I think the key point that I take out of the article on this thread is " It seems likely that these men have attempted such activities with other women and failed." Anthony's point is that all the victims who stayed and took it where victims in the past but also the key is that they were "NAIVE" to the fact that some men are like this. The fact is, girls need to realize that people's sexual sides lie on a continuum from gentle to aggressive, giving to taking, and that they need to be very careful about the kinds of people they allow in their sex lives b/c obviously, the gentle and giving ones are not going to be the problem and can take "no" for an answer. And these guys knew how to pretend to be giving/gentle from the get go and slowly work on their victims. So girls need to learn to be able to read red flags and to take off when they see one. For me, it was a friend's dad who didn't go into details but who kept reminding his daughter that what boys want is not always what she is going to want and to keep a look out for her best interests in a relationship. It worked for them and I even took his advice. Just talking with your kids in a gentle way, without even having to go into too much detail for their age, can prepare them to be aware that there are sick puppies out there.
 
I like reading the articles but some are a little hard to get through and, for me, this is one of them. I think I’m going to approach this one a bit at a time. But I’m glad it’s here. The more information we have the quicker we heal. Hopefully.
 
I've never really considered myself naive. I'm keenly aware that I'll do almost anything for 'love'. Thankfully less now that I've been through an experience that this article could have been based on. In fact, the professor I was involved with actually wrote a book on the subject of sadomasochism. A critical analysis. I was intrigued and he was charming and I felt as if he was genuinely interested in so much about me that no one had ever even bothered to take notice of. Looking back and having been to many support forums on the net, I realize how much of a carbon copy men like this are. In a way, that is a positive. They are completely unoriginal and not self-aware. They're too busy focusing on their targets. Social isolation is such a dangerous thing. I'm lucky that my experience lasted only about 3 years; I still had friends who hadn't forgotten about me.

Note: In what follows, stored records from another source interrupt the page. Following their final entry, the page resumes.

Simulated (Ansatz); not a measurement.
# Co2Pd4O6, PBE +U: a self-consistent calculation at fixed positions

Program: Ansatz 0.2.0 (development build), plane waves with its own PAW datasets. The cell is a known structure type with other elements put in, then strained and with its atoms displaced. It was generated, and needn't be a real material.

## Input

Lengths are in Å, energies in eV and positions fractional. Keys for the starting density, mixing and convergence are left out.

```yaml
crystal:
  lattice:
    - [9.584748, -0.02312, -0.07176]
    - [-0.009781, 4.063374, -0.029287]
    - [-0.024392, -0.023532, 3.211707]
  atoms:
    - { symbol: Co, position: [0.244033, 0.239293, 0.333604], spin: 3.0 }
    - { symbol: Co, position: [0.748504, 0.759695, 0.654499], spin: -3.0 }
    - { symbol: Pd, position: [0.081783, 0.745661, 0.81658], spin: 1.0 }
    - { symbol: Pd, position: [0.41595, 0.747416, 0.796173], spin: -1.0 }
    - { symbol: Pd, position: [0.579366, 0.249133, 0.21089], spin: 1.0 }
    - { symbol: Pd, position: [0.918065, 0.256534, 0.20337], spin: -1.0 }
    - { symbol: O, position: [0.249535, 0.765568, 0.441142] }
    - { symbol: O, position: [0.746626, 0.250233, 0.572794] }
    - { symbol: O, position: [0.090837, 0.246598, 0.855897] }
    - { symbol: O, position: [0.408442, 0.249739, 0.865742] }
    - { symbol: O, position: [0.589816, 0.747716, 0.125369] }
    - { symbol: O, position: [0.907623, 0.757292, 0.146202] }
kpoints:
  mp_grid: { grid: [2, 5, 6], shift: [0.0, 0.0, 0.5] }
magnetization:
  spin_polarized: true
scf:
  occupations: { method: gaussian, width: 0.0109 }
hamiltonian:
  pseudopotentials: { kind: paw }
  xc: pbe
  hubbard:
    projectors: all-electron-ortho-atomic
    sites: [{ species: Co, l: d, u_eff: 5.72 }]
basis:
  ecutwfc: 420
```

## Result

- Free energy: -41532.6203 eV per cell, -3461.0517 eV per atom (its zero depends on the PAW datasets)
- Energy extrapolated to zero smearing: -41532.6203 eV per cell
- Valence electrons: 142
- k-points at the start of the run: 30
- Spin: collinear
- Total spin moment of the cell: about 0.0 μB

It took a near death experience (strangulation) and a friend convincing me I was loved to actually call the police and have the guy arrested. I had actually called 911 about a year earlier, but the police let me go back to the house because I said things would be OK. (I was afraid he would kill me, if that makes any sense) Unfortunately, a lawyer he became 'friends' with upon first moving to town, represented him in court and he basically got away with all of this. The small community here doesn't really want to deal with him, but to me that's not justice. He'll keep doing what he does, and I surely wasn't the first. He even took me to court a year after his arrest to try to get rent money from me (as if I was merely a paying tenant). Thankfully with PTSD I was excused from having to be in the same room as him, with a letter from my T.

Although this man is not the cause of PTSD for me, the situation was the last straw. I'm very edgy and distrustful. I mainly just want to take to the bed these days. What makes me angriest is the fact the university I attend backed me up very little. They wanted to 'save face' and that's the way the world is most of the time. Sometimes I think it's the smaller things like that, that piss me off most. What I consider betrayal from those I would hope to expect more from.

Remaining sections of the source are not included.